Of course we had free admission with our National Trust membership cards, but if we'd wanted to go the working farm or visit the servants quarters and see staff in period costumes informing us about life in days gone by then it would've cost us 6 quid each! Ah well, seeing as we spent 5 weeks of our limited budget in the first two weeks of our trip, we decided against the optional extras and concentrated on the Hall, the monuments and the gardens - and we weren't in the least disappointed ...
View from the river Sow towards the Hall
Shugborough Hall really is an exquisite example of how the rich used to (and many still do bless them!) live. One can only imagine the advantages there would have been (be!) living life amongst such luxury. I'm really not sure I would enjoy it, you'd have to fraternise with other 'rich' people, many of whom can be rather false and intimidating in my experience; but I suppose one never knows if one has never had the chance to experience it!
The house dates from 1693, inherited by Thomas Anson in 1720 (a descendant of Lord Lichfield), and until April of this year there's been a member of the Anson family residing in the Hall.
We were informed that the property was handed over to Stafford Council and the National Trust following crippling death duties in 1958 and 1960 when Patrick's father and grandfather died. His father was only in his forties and tragically died from a bee sting. Isn't it appalling that the government takes so much money just because someone has died - even if you 'own' property it doesn't actually mean that you have any money! It must've been heartbreaking for the family to part with their inheritance - though maybe in some way it was a relief to not have to maintain such a huge property and grounds?

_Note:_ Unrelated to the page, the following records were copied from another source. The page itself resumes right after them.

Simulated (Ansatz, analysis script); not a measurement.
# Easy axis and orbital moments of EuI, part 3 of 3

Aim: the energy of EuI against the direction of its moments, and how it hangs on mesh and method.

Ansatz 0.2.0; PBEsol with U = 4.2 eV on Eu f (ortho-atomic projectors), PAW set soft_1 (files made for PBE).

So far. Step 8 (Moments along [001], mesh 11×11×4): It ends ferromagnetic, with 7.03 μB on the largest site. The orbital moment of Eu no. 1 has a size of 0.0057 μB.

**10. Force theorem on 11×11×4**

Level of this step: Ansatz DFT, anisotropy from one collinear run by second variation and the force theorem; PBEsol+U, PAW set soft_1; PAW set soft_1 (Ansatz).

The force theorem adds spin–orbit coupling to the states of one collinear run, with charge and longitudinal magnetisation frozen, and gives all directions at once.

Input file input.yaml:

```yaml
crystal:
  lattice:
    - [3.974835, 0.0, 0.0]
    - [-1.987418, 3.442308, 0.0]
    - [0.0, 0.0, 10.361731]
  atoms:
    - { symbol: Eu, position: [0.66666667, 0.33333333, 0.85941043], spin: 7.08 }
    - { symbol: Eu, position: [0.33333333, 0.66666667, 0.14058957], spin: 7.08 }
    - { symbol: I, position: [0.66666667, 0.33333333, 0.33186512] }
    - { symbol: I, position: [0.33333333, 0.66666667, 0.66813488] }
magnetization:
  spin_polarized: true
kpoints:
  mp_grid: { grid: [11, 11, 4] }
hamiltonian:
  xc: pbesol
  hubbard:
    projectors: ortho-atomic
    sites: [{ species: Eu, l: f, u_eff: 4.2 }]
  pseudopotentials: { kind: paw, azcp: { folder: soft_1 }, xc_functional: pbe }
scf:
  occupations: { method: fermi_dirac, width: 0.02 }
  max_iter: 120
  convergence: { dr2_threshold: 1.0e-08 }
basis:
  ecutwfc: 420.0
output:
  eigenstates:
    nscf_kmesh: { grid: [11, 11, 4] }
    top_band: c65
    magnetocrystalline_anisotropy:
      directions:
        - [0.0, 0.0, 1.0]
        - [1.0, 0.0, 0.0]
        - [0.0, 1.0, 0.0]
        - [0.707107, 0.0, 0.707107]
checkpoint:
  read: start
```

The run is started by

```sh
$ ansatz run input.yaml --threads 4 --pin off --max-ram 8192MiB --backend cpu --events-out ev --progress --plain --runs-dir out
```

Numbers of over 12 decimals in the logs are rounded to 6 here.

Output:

The extravagant monuments in the garden were commissioned by Admiral George Anson; a neo-Grecian architect called James Stuart built them, and they've mostly withstood the test of time.
The 'Red Bridge' was built specifically for the family to ride in their horse and carriage the 300 yards to church. The Essex Bridge couldn't fit the carriage on - heaven forbid that they'd have to walk!
The Chinese House, to the side of the bridge, is believed to be the first of Thomas Anson's garden buildings completed in 1747. Unfortunately it has limited opening times, and Thursday wasn't one of them!
There's a strongly held belief of links to The Holy Grail at Shugborough - 'The Shepherd's Monument' has letters inscribed at the bottom and to date no-one has been able to crack the code. It's also rumoured that the book 'The Da Vinci Code' was based around this!
Along with the ancient monuments there's currently a 'Wildlife and Sculpture Trail', by students and lecturers from Stafford College, until 28 October - including some very clever and thoughtfully placed pieces to adorn the Grade One listed gardens.
When the Anson's bought Shugborough in the early 18th century, there was a small settlement present. As they wanted all of the land to themselves, they evicted the families living there and built them new homes in the nearby village of Great Haywood. They would have been far superior to the homes they'd previously occupied, but imagine being uprooted and not being able to do anything about it?
The symmetrical cottages on Trent Lane - built to re-house the previous occupants of Shugborough - now worth a small fortune!
The interior of the Hall that the public are given access to is just breathtakingly beautiful - lots of neoclassical architecture and furniture. So ostentatious, but one can imagine the glory of dining there or dancing in this grand entertaining room ...
Sandra managed a little waltz along the carpet just to see how it feels!
Incredibly detailed ceiling freezes and mostly authentic furnishings
Lord Lichfield lived at Shugborough, leasing rooms from Stafford County Council who co-own the estate along with The National Trust, until his death in 2005 at the age of only 66 from a heart attack/stroke apparently - such a young age to die, maybe his indulgences in the 60's and 70's were to blame? There's an exhibition of some of his brilliant photography from that era at the Hall currently; Barry met him in 1986 when he visited the NZ Professional Photographers conference and says he was a lovely man.
The drawing room and library
The current Earl Thomas Anson had been leasing a large private 'flat' (around 36 rooms!) at the Hall until April this year when he moved to his new residence in Devon, bought with his wife. It's sad that there'll no longer be a member of the Anson family at the estate anymore, the end of an era.
It was yet another chilly and cloudy day, not the best for photos, but Barry always seems to manage to overcome the conditions with flair! What a shame Lord Lichfield wasn't there - they could have had a great chat about photography across the globe.
We moved on late afternoon and had a stroll into Rugeley. It's certainly not the most appealing of places - but then at 1900hrs, only 11 days away from the longest day of the year, it was grey and dismal so anywhere would have looked dark and dank in such circumstances! Barry did his best to make it appealing ...
Having not filled up with water since Monday we had to move along to find some or we could run out mid-shower - it took a bit of time to get a suitable mooring meaning dinner wasn't consumed until after 2100hrs! Crikey, I can feel another lie-in coming on in the morning, what a decadent life we're living ...
Hawkesyard Hall - just outside Rugeley - now a restaurant and spa
Armitage Shanks - likely to always be a thriving business!!
And another fabulous flower shot to brighten the day in this dismal 'summer' weather!
On Friday we're visiting Sandra's niece, Vicki, and great niece, Ria-May, in Handsacre, how cool that they live so close to the canal.